Japan’s Rakuten Acquires Singapore-Based Viki Video Site for $200 Million
September 2, 2013 Leave a comment
Exclusive: Japan’s Rakuten Acquires Viki Video Site for $200 Million
SEPTEMBER 1, 2013 AT 6:44 PM PT
The deal was set to be announced next week, but after I queried the company about it, its CEO, Hiroshi Mikitani (whose nickname is Mickey), confirmed the transaction, although he declined to give the price. That would be $200 million, according to sources with knowledge of the situation. “Our foundation is not only limited to e-commerce, but an intention to strengthen our ecosystem in Japan and worldwide,” he said in an interview. “We have been looking into finding a global solution for video.”It is, in my humble estimation, an exciting and innovative purchase by Rakuten, which has been aggressively expanding globally over the last two years to compete with Amazon and others. It is currently in 13 markets worldwide.
That includes a big investment in social bookmarking phenom Pinterest, as well as the$315 million purchase of the Kobo e-book business.
Viki — a combo of “video” and “wiki” — is a fascinating addition to these, a startup that began in Singapore, offering premium television, movies and music videos that are made globally accessible via crowdsourced subtitling via PCs and over mobile devices.
“Community members subtitle their favorite videos into their preferred languages under a Creative Commons license using Viki’s subtitling technology, which enables thousands of fans around the world to collaborate in dozens of languages at once,” said Viki on its website.

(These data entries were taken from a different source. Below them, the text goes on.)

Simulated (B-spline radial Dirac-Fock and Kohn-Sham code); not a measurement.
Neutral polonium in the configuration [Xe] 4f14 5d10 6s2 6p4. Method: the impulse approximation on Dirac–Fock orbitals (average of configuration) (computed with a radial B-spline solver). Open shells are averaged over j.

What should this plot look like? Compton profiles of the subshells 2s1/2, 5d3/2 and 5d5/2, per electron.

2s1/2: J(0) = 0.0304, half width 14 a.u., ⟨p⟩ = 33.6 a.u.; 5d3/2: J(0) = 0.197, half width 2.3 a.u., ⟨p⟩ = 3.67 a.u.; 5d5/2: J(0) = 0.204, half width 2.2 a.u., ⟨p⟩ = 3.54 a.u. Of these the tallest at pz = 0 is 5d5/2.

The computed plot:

Viki’s videos have been translated into close to 170 languages, or about 500 million words. It is growing fast in Southeast Asia, but is currently aiming at expanding into Latin America and Europe.
For example, I am currently enjoying “Amaya” from the Philippines, which has his can’t-miss come-on: “Can a young princess raised in secrecy rise to fulfill her prophesy as the most powerful woman in Philippine history?”
(Well, can she?!?)
Viki makes its money much like Hulu does, with in-stream advertising revenue that it shares with content producers. There is a subscription and data play there, too, but a non-paid content model powers its business for now.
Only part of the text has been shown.